Post by polymath » August 9th, 2011, 11:58 am

Audiovisual media doesn't depict thoughts, or introspection writing mode, as well as text. Cinematic devices like voiceover soliloquys and dramatic mononlogues and camera objective perspective techniques imitate thought. The former, the television situtation comedy Scrubs carried voiceover to its logical extreme. Silence of the Lambs' camera techniques depicted the first person perspective of Buffalo Bill, with thoughts expressed by voiceover.

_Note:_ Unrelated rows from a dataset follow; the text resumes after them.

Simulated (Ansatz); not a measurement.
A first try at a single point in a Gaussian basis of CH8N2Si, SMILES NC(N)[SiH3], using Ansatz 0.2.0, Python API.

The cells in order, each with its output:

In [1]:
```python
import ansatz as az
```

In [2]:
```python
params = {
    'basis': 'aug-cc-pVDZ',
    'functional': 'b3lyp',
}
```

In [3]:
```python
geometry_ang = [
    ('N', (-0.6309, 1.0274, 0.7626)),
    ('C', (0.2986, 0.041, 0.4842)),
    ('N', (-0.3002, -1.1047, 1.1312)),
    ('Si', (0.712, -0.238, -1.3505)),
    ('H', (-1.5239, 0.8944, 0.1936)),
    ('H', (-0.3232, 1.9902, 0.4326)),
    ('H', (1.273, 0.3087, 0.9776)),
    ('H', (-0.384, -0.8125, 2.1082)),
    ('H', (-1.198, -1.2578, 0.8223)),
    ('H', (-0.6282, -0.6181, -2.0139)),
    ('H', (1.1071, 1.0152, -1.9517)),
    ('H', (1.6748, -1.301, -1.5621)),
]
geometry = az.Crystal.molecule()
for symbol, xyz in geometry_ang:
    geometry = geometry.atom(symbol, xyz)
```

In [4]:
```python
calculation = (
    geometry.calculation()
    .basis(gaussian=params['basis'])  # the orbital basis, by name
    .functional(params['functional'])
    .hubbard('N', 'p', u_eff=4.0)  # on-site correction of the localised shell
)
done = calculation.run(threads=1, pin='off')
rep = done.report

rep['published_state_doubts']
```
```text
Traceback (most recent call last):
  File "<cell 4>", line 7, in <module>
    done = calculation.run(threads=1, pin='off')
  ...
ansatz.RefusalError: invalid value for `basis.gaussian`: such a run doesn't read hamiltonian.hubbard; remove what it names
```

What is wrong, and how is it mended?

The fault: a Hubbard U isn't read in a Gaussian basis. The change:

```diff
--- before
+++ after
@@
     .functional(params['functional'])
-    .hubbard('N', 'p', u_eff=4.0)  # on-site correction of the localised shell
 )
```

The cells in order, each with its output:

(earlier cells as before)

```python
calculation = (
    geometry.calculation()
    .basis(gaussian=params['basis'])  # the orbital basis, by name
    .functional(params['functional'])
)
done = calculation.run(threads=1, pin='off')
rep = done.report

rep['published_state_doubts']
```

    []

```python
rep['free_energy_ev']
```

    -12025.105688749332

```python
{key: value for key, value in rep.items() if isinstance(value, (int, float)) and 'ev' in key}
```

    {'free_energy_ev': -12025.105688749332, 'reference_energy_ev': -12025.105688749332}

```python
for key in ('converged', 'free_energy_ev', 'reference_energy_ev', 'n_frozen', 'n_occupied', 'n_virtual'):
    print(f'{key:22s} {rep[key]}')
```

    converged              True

Text, on the other hand, has free rein with thoughts through depicting free or tagged, direct or indirect thoughts. If visual media cannot imitate the introspective perspective of characters the way text does, it's often left out. Another scene from Silence of the Lambs, Clarice Starling at the rural morgue preparing to examine a Buffalo Bill victim skips altogether Clarice's introspection that artfully makes the scene's meaning. Jack Crawford puts the onus on Clarice to clear the looky-lou sheriff's deputies and troopers out of the morgue. On point, being tested by her superior, she appreciates the sensitive situation and how to solve the problem by working it out in her mind, a thought exercise. The film depicts the scene with a few camera angles and dialogue lines in a matter of moments. The novel scene takes up several pages. The film doesn't do the novel's scene justice.

Film doesn't foreshorten story time very well. It cannot without cinematic devices that are shy of the bar text sets. Slow motion is a time foreshortening device that when done well almost substitutes. I think slow motion is overdone and often done artlessly. Text foreshortens story time by drawing out narrative time. The fleeting emotional thought reactions between an inciting cause and a subsequent effect-reaction can be artfully depicted in text. What takes a microsecond in real time can occupy several pages and minutes in narrative time, thus foreshortening story time and imitating the standstill of time humans experience at emotionally tense moments that allow for conscious or nonconscious thought. Nonconscious thought, now there's the art and motherloving hard to imitate.

Another cinematic device and screen or stageplay technique foreshortens story time by foreshortening camera objective perspective. Foreshortening is basically using a long camera objective with a narrow depth and field of view. A focal foreground subject is in focus and the background is blurred. Using a long telephoto lens and shooting from a distance closes in close, zooms, on the subject narrative distance-wise.

The stageplay technique is known as a Pinter Pause. Playwright Harold Pinter consciously mastered the technique that Shakespeare almost grasped. I expect audiences of Shakespeare's time weren't ready for that close of a narrative distance, or psychic distance in an audiovisual vernacular. Hamlet's "To be or not to be" soliloquy in the cemetery is a traditional classic example of Shakespeare's story time foreshortening, closing narrative or psychic distance technique that wowed audiences, but didn't close in so close audiences of the time were upset by voyeuristically disturbing psychic access to thoughts. I imagine as limited a censorship as Shakespeare enjoyed in the heady Elizabethan era's lusty exuberances, that would have been one bridge too far for church and moral authorities to have allowed. Communing with the devil mind reading and all that.

Pinter Pauses are emotionally poignant moments when a character on stage stands mostly still and speaks few or no direct speech words. No dialogue. Emotional expressions and gestures and body language take the place of expressing thoughts aloud by soliloquy or dramatic monologue. The film equivalent zooms in on a subject's external emotional expressions and foreshortens time by closing so close sweat droplets become waterfalls, hair folicles become forests, facial lines become chasms, and so on.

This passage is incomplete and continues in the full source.